Testimony of Eric C. Olson
Deputy Director, Center for Voting and Democracy
Before the Maryland Special
Committee on Voting Systems and Procedure, January 4,
2001
Thank you, Secretary Willis, and members of
the committee for this opportunity to testify on voting systems and
procedures in the state of Maryland.
I am deputy director of the Center for Voting and
Democracy, a national non-partisan, non-profit organization that
studies elections - local, state, federal, and international - and
advocates reforms to promote increased participation as well as
strong and fair representation. We were founded in 1992, and are
Maryland-based - in the city of Takoma Park. Our Center's president
is former Congressman and presidential candidate, John B. Anderson.

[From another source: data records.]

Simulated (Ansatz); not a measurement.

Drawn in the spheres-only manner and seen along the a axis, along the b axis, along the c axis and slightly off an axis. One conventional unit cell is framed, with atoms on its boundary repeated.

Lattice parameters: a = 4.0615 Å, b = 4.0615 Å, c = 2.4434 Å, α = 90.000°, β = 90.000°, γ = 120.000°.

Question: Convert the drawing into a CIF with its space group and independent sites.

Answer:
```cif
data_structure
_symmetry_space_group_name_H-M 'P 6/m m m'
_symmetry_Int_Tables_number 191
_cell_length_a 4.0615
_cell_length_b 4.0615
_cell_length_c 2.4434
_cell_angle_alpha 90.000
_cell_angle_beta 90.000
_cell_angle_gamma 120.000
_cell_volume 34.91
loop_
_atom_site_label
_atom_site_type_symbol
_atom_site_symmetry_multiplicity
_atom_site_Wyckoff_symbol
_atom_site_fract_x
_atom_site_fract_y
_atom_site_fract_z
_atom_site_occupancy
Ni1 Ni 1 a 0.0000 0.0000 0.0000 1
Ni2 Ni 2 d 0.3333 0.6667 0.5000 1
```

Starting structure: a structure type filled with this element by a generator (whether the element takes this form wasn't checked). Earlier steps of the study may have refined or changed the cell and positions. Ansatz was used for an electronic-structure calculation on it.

We have particular expertise in alternative
election systems like instant runoff voting and forms of
proportional representation used within the United States and
throughout the democratic world, as well as in redistricting and
other areas. We have a keen understanding of the importance voting
equipment plays in selecting public officials - and for us it runs
far deeper than even the crucial issues illuminated about punchcards
and chads in Florida. The choice of voting technology can either
constrain voters and public officials from taking advantage of
election system advancements available today and in the future, or
it will provide flexibility. We hope the committee will recommend
equipment that gives us the greatest flexibility possible to improve
our voting systems in the future.
I have provided a number of attachments that
address more specifically some of the voting system reforms in which
we specialize like instant runoff voting and proportional
representation, and I have provided copies of fact sheets also
available on our website, www.fairvote.org, comparing and
contrasting various voting equipment, as well as other materials
that may interest the committee. Because much specific information
is available in these supplementary documents, I will be providing
more general comments in my testimony today, and I am available to
answer any questions today or in the future.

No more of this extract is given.